The Federal Deposit Insurance Corp. (FDIC), in an effort to get rid of residential and construction loan assets from failed banks, has priced two note offerings totaling $1.8 billion to "robust market demand," according to a source familiar with the transaction.
This is the first in a series of three deals said to be totaling $4 billion. These notes, which are wrapped with a 100% FDIC guarantee, were rule Rule 144A debt offerings.
Barclays Capital was the sole bookerunner on the $1.8 billion offering. It was divided into a $1.33 billion floating rate transaction and a $480 million fixed-rate deal.
According to a person familiar with the offering, the floating-rate portion priced at 55 basis points over one-month Libor, which is 10 points tighter than the initial price guidance of 65 basis points over one-month Libor.
Meanwhile, the fixed-rate portion priced at 85 basis points over i-swaps, or 5 to 10 points tighter than the initial price guidance of 90 to 95 basis points over i-swaps. The fixed-rate portion priced at a slight discount at 99.61019 with a coupon of 3.25% and a yield of 3.367%.
According to ASR sister publication National Mortgage News sources, the buyer of these notes will pay a fraction of the assets' value, work the underlying loans, and share part of the upside with the government. By selling structured notes, the FDIC will also be receiving some cash upfront, a report from National Mortgage News said.
As to why the FDIC chose to place these notes in the private placement market, an ASR source said the FDIC might not have wanted to deal with the level of disclosure it would have needed for these assets if the deals were placed in the public market.

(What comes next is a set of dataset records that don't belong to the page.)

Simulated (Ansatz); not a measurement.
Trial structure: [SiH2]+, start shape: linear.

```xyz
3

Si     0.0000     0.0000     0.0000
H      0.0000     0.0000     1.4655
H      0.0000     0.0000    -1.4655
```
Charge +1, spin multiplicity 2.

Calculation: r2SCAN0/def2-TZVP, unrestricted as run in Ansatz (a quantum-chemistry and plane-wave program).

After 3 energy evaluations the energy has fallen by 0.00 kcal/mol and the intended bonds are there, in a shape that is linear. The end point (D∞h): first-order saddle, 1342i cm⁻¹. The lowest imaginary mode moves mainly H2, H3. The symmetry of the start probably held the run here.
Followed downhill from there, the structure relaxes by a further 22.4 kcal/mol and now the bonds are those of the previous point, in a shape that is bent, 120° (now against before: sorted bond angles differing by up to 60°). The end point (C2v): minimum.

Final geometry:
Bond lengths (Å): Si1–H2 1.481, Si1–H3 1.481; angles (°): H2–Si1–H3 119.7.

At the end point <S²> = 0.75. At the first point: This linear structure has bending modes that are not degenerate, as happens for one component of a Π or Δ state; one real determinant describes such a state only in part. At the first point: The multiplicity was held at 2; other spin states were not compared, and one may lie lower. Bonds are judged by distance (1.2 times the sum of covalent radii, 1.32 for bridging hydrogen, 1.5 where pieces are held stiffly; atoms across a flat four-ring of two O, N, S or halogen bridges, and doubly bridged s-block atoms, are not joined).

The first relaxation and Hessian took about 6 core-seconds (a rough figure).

"This leads you to the FDIC's timing," the source said. If these deals were not privately placed it "could take too long to get the public disclosure together, and on a greater level, to get Securities and Exchange Commission (SEC) approval. But then again, does the FDIC need SEC approval to do a public offering? Typically, if you want to do something faster and cheaper you go with private, the trade-off being the falloff in execution. That said, maybe the FDIC thinks they have buyers that don’t care whether these deals are placed in the public or private markets, so the execution will not suffer, and so why deal with a public offering?"